Fantastic Fest Review: IRON FISTS AND KUNG FU KICKS Is The Story Of A Genre

A sprawling martial arts history the whole family can enjoy.

I’m a fan of kung fu films, but not a devotee of the genre. I think that places me in the primary audience for Iron Fists and Kung Fu Kicks, a highly enjoyable and moderately informative documentary about the history of kung fu cinema. Serge Ou’s film is a sweeping overview of the genre, telling the stories of its creators, its fans, and its influence on the world at large over the 50 years since its creation. Some of Iron Fist’s sprawl might feel a little unfocused at times, or overly brisk in its race to make sure everyone gets mentioned, but that doesn’t take away from the fact that this is an incredibly fun film and a great entry point for new fans.
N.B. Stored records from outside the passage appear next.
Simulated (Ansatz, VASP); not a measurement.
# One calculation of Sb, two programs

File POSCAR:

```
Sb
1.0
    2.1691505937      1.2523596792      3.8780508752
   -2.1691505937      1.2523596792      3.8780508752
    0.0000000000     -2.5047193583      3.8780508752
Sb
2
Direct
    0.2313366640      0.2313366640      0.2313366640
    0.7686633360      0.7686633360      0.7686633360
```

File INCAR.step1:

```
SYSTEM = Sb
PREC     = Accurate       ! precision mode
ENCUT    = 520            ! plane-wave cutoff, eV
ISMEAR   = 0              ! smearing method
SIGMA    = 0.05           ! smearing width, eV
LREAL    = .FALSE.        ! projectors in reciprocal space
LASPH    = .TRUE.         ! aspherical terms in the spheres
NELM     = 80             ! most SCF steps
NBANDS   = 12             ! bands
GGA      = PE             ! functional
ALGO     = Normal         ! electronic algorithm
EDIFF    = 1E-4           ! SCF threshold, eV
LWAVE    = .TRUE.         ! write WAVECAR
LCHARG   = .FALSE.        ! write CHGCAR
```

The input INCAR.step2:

While the film gives some insight into how kung fu movies were first conceived—touching on the genre’s origins in Peking opera—Iron Fists and Kung Fu Kicks is mostly concerned with how the films were distributed, received, and adapted in the West. This isn’t a flaw—it is an Australian production after all—but a clarification on the doc's point of view. Films and filmmakers who became popular in the West get the most attention here, and most of the interviews are with westerners.

Still, the diversity of the interviews is one of the film’s strongest suits. Actors, writers, producers, stunt professionals, martial artists, editors, dub artists, historians and fans are all well-represented here. You can’t claim Iron Fists doesn’t appreciate that there are no small roles in movie-making.

Iron Fists and Kung Fu Kicks doesn’t neglect the heavyweights either: the Shaw Brothers, Golden Harvest, Jackie Chan, and Yuen Woo-ping get tributes. But by far the longest passage of the film is on the career and legacy of Bruce Lee. Lee’s unique screen presence and stratospheric contributions to the kung fu genre are well-conveyed, to the point that I walked out of Iron Fists excited to revisit his films. A weakness of this section is how Lee’s training by Ip Man is entirely glossed over, even while the doc praises Lee’s athletic rigor and creative fighting style.

The Lee section is also where the doc chooses to address Westerners’ cultural appropriation and whitewashing of martial arts. By focusing on how this affected Bruce Lee’s career, the doc becomes surprisingly in-depth. As with most things, Hollywood didn’t realize what they had with Lee until it was too late. The controversy around ABC’s Kung Fu—a series which starred David Carradine in yellowface and was likely based on a stolen idea of Lee’s—is fully recounted to contextualize how the rise of kung fu cinema in the West clashed with Hollywood’s racist discrimination practices.

Once Iron Fists and Kung Fu Kicks finishes exploring Bruce Lee’s biography—as well as the subgenre of Bruce-sploitation cinema that proliferated in the wake of his death—the doc becomes a sprint to catalogue every major martial arts film development up until recent years. Obviously, the film isn’t able to offer a detailed exposé on any of these topics, but it’s still interesting to see the film’s arguments for how martial arts films influenced American breakdance, which then gave rise to hip-hop. Or how Hong Kong martial arts choreography influenced American action movies in the 90s, changing the landscape of action films worldwide. None of this information is really ground-breaking, but it’s convenient to have all this info compiled in one place for newcomers.

My main areas of enjoyment with Iron Fists are the parts where it acknowledges how weird kung fu movies can be. From the written-on-the-fly scripts of most of the Golden Harvest films, to the obnoxious dubbing practices the films underwent for their western releases, to their incredibly lax and dangerous stunt practices, I was thoroughly entertained. If you’re a fan of kung fu movies—or just interested in emergent cinema in any way—then maybe you’ll be entertained, too.